AI Monitoring
Attendance
IT-CF Luis Pigueiras, Massimo Paladin, Miguel Santos, Pedro Andrade, Ivan Fedorko (speaker)
IT-CIS Marek Domaracky
IT-CS Véronique Lefebure
IT-DB Georgios Kaklamanos
IT-DI Denise Heagerty
IT-DSS Alex Iribarren, Jan Iven
IT-OIS Tim Bell, Zilli Stefano
IT-PES Gavin Mccance, Ioannis Agtzidis, Manuel Guijarro, Steve Traylen, Vítor Gouveia
PH-ATLAS Alexey BuzyKaev, Sergey Baranov, Yuri Smirnov
PH-LBC Loic Brarda
PH-LCD Andre Sailer
PH-UCM Ivan Glushkov
Questions
Q - Are you going to provide common tools to check the status of the node?
A - There will be tools, lemon cli, roger, etc...
Q - Why roger isn't in the architecture?
A - Roger is a snow consumer and doesn't provide any notification
Q - What are the plans for the dashboard?
A - The dashboard is a secondary tool that provides an overall vision of what happened on the last days.
Q - How is the integration between metrics and FE? Can we define a metric to reach the service manager?

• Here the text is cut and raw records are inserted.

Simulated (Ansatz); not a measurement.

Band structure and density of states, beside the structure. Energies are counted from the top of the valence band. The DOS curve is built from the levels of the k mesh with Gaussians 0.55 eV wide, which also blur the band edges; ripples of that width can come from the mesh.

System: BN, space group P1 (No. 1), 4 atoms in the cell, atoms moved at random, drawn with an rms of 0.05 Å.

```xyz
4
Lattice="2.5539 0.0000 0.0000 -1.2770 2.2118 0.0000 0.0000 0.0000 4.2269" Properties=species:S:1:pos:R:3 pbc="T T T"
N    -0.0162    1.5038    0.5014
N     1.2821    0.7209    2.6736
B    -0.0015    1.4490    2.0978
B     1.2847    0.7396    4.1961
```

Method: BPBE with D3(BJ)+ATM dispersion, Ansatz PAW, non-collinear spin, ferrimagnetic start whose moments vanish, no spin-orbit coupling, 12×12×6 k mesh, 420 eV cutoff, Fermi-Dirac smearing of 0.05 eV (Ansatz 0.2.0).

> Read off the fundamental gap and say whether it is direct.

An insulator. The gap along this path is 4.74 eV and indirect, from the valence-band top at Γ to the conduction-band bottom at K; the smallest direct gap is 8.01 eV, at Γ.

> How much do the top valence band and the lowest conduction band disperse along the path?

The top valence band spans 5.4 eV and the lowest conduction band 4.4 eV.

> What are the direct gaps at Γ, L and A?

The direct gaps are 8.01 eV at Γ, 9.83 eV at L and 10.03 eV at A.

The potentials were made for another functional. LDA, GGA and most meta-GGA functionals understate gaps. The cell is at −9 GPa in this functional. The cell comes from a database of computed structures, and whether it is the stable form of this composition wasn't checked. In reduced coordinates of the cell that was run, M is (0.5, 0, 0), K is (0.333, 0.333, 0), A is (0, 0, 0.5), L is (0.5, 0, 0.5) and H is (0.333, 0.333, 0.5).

A - Each metric has is own responsible and an associated FE, with the exception of the hardware at the moment we don't know where is supposed to go. It is possible to define metric per box. The puppet variables define the responsible.
Q - Who is the metric manager?
A - The metric manager is the responsible of the egroup.
Q - There are some situations where the desired FE target for many Lemon exceptions in SNOW should be the owning FE of box (e.g swap full). What to do?
A - The tickets get redirected to the application owner rather than the operators.
Q - What is the status of the migration of the Alarms and how many alarms are defined in Quattor?
A - Around 500 alarms and some of them are legacy, not all of them are going to be migrated
Q- Where is the definition of the alarms and exceptions?
A - The notification message contains a link where we can check the meaning of the alarms/exception.
Future meetings
The next meeting will be in 2 weeks and is expected to be about the new development workflow of the Configuration Management.